Mishcon de Reya has lost a High Court case against Sports Direct owner Mike Ashley, disputing an alleged £15m business promise made at a pub.

Former Merrill Lynch investment banker Jeff Blue claimed that Ashley had promised him £15m in a pub discussion if the retailer’s share price doubled within three years. At the time in January 2013, shares in Sports Direct were trading at around £4 per share.

Fountain Court Chambers’ Jeffrey Chapman QC and Simon Atrill were instructed by Mishcon de Reya’s Richard Leedham for Blue, while One Essex Court’s David Cavender QC and Tamara Kagan were instructed by RPC head of commercial, IP, tech and media Jeremy Drew for Ashley.

Mr Justice Leggatt said in his High Court decision that the fact that Blue had convinced himself that Ashley’s offer was a serious one “shows only that the human capacity for wishful thinking knows few bounds”.

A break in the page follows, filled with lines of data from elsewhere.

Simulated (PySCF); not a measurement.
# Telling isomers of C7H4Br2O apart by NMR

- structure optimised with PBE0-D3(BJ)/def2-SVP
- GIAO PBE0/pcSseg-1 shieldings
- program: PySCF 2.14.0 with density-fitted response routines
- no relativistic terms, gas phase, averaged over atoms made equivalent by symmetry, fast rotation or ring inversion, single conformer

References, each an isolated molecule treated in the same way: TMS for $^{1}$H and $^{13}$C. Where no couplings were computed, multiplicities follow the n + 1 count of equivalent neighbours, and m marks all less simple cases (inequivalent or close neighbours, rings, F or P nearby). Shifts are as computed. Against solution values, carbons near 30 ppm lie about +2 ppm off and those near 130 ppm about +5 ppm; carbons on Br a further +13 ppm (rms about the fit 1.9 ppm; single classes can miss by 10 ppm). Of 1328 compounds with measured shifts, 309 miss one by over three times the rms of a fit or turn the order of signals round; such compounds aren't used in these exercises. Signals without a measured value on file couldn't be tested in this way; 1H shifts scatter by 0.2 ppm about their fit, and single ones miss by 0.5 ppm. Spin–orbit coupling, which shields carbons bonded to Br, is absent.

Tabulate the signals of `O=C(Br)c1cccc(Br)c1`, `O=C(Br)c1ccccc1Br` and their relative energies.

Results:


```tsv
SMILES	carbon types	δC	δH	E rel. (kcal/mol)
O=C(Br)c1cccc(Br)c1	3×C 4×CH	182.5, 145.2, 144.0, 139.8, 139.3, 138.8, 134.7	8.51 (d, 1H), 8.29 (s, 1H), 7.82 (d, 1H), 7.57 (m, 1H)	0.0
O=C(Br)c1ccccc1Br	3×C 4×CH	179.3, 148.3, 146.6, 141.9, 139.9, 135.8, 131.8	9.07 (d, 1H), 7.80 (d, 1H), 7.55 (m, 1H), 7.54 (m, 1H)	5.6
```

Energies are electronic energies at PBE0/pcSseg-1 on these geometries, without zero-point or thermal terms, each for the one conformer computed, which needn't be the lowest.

Ashley gave evidence during the trial saying he “recalls talking about the Sports Direct share price and how much he would be worth at different hypothetical share prices” but does not recall any discussion of paying Blue a sum of money if the Sports Direct share price reached £8 per share.

Ashley also claimed that he was trying to get drunk that evening, that Espirito Santo Investment Bank head of market Simon McEvoy, who was also present, “stood at the bar and ‘kept the pints coming like machine guns'”, that they must have had four or five rounds in the first hour and that he (Ashley) was making Blue keep up with the others.

It was argued on behalf of Blue that, while this might be true in the case of an ordinary businessman, Ashley is not an ordinary businessman but is someone who adopts an “unorthodox approach to taking business decisions in informal settings while consuming substantial amounts of alcohol”. In particular, Blue relied on the fact that, at Sports Direct’s weekly senior management meetings he had witnessed Ashley (and others) drinking alcohol, sometimes allegedly in copious quantities.

Mr Justice Leggatt said in his judgment: “I see no reason to doubt the evidence (…) that everyone was laughing during the conversation, nor the evidence of Mr Tracey that during the conversation Mr Blue had a big grin on his face and was looking ‘over the moon’.

“Mr Blue’s explanation for why he did not mention the subject to Mr Ashley until, on his evidence, late December 2013 is that he saw no need to do so because their agreement was clear and he trusted Mr Ashley to honour it. But that explanation does not stand a moment’s scrutiny.”

He continued: “Even if Mr Blue had believed that Mr Ashley was being serious, the circumstances in which the conversation took place – an informal meeting with Sports Direct’s new corporate brokers in a pub in which the drinks were flowing, people were laughing, and when Mr Blue (on his own admission) had been surprised when the idea of offering him an incentive had been discussed – would at the very least have signalled the need to get Mr Ashley’s confirmation of the arrangement in the light of day.”

Last year, The Lawyer reported that RPC slammed its client Sports Direct in a report heavily criticising working conditions at the retailer’s warehouses, two years after the company side-stepped an employment tribunal over zero-hours’ contracts.

The report, commissioned by Sports Direct and authored by the law firm, was published in response to allegations that the business had mistreated its staff through the use of zero hour contracts and had breached national minimum wage regulations.